REVIEW ROUND-UP: Gogol Bordello, The Beths, The Darling Fire

A stylised drawing of a ship. The flag is heart-shaped with the colours of the Ukrainian flag, and Gogol Bordello’s logo on it

Gogol Bordello


While Solidaritine on its face doesn’t strike as a particularly significant album for Gogol Bordello—now nine albums in, they’ve become more of a consistent punk presence than anything else—it’s got a power inside that shouldn’t be ignored. It’s an album about “uniting the people of goodwill,” as frontman Eugene Hütz describes it, contextualised through the conflict in his homeland Ukraine that tacitly makes this Gogol Bordello’s weightiest album in a while. At the same time, the message of solidarity and power is one that’s kept explicit; it’s not an album overburdened by the bleakness surrounding it, as Gogol Bordello are too inherently raucous and precocious to be as such.

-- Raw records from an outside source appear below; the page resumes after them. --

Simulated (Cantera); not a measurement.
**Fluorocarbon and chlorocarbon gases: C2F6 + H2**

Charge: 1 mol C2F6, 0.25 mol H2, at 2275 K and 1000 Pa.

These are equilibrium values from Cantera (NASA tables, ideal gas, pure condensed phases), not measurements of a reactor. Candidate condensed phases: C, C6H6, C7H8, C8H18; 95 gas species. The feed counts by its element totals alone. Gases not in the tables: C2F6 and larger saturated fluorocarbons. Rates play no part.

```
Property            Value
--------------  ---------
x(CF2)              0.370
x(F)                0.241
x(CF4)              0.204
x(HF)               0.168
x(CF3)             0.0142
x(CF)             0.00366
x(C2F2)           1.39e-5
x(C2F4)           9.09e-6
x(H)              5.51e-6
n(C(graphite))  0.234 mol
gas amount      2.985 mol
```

Thus, Solidaritine is another welcome shot of life that Gogol Bordello tend to excel at, where the punk philosophy and attitude mixed with the richness and colour of Romani music makes a blend that still sees them in a class of one. They remain refreshingly diverse within it too, no doubt in part to the deliberately scruffy and bedraggled execution that boosts their fluidity even further. Shot Of Solidaritine is one of the album’s most straightforward punk notes, but it’s never quick to settle down evidenced by elements of ska-punk on Focus Coin; hulking oompah lurches on a cover of Fugazi’s Blueprint; and glistening folk-punk on Era Of The End Of Eras. That’s all within the first run of tracks too; Solidaritine isn’t short for gems all the way down of varying styles, like Knack For Life’s ramshackle barroom stalk or the undisputed banger that is Fire On Ice Floe.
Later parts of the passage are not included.